THE VOICE CONNECTION
SOUND OFF

Welcome to The Voice Connection Sound Off; a forum for users of books like Raise Your Voice, Melody to Madness, The Ultimate Breathing Workout, and Unleash Your Creative Mindset, as well as a place for Vendera Vocal Academy members to interact.

This message board was created so that singers could come together and "sound off" to help support each other during vocal development and the creative process of unleashing the creative spark that occurs when writing and producing music. Currently, myself and vocal coaches Ben Valen, Ray West, and Ryan Wall are here to respond periodicially to your questions, with new vocal coaches coming soon. But, feel free to help each other too:)

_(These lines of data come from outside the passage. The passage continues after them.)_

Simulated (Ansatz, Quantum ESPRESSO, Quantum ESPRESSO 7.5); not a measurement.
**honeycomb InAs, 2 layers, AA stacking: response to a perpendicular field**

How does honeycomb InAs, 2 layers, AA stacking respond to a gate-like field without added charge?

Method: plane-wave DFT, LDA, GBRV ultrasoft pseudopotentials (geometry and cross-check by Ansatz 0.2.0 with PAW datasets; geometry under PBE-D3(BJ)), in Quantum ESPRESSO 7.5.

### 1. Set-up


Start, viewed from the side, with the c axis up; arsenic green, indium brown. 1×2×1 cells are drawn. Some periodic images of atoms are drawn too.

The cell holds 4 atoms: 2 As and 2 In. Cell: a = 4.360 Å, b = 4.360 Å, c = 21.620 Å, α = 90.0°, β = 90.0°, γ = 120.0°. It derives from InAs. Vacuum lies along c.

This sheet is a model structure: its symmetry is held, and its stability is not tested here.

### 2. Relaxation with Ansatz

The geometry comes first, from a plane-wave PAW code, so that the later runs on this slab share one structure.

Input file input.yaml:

This board is here for you to ask questions about my and my fellow coach's books, videos, and MP3 programs, as well as offer others help with our vocal techniques. You may also post videos of yourself and your band to share your music and ask for critiques.

Please refrain from negative comments, profanities, spamming, and inappropriate criticisms of vocal methodologies, vocal coaches, and singers. All negative posts will be deleted and subject to banning without question. I will not respond to negative posts, because, as Mark Twain once said, “Never argue with stupid people, they will drag you down to their level and then beat you with experience.” With that said, positive criticism is welcome because that is how you'll grow as a singer during the training process.


The Voice Connection - Sound Off
Start a New Topic 
Author
Comment
Good Technique to Find Correct Support?

I've been reading a lot lately about how some people are able to get into their upper range easier using Brett Manning's "No Support" rule. I messed with that a little bit and found that I could hit an A4 easily with that technique.

But I was wondering, what if you do a siren with no or very little support, and once you get to the top note, add the support to make the note stronger without the ease or quality declining?

I only tried that once or twice today, but to me it seems that this would almost teach how to support correctly without the throat clenching up. Otherwise, the top note would start to crack and you would start to strain. I also think that maybe it would help with bridging into head voice.

Re: Good Technique to Find Correct Support?

your talking about transcending tone dude!
interesting man. did you notice how when you siren up with no support your voice doesn't crack or flip it just goes through its natural changes? unfortunately the power isn't there, maybe its a case of adding support slowly as opposed to just jumping right into a hard support? did your a4 sound like a falsetto but "feel" like a connected full tone? this is what i'm experiencing, let me know if its the same for you

my conclusion for my own personal training now, is that for me, its better to do brett mannings stuff to learn to develop good technique to sing freely in my range, then work on adding power by working with jaimes stuff. i'm going to "ramp into" jaimes stuff rather than go straight from soft brett manning stuff to hard jaime stuff. easing in the support rather than slamming back into the way i was doing it. this is my personal method atm. i've gone back to singing songs very softly and found i could hit all the notes i'd ever want to hit, yeah there was no power and sounded crap but it was all connected. least i know i can do it now its a matter of over many months developing the power to get those notes sounding awesome.

before when i used to do transcending tone i'd really try and get it to full voice, at the cost of technique. now i'm just slowly ramping in to where if i put any more support it's gonna feel too much, its like the more support i add the more it "weighs me down" making it harder. i'm finding a middleground where it sounds good and doesn't weigh me down as much.

Re: Good Technique to Find Correct Support?

Haha, when I was writing that I really started to think that it sounded a lot like Transcending Tone, but instead of starting in falsetto, I just sirened up and then added support.

I'm gonna try this more tomorrow, but just the little I did of it today, it seemed like it might be a useful exercise to get a connected voice and more powerful notes in the upper range.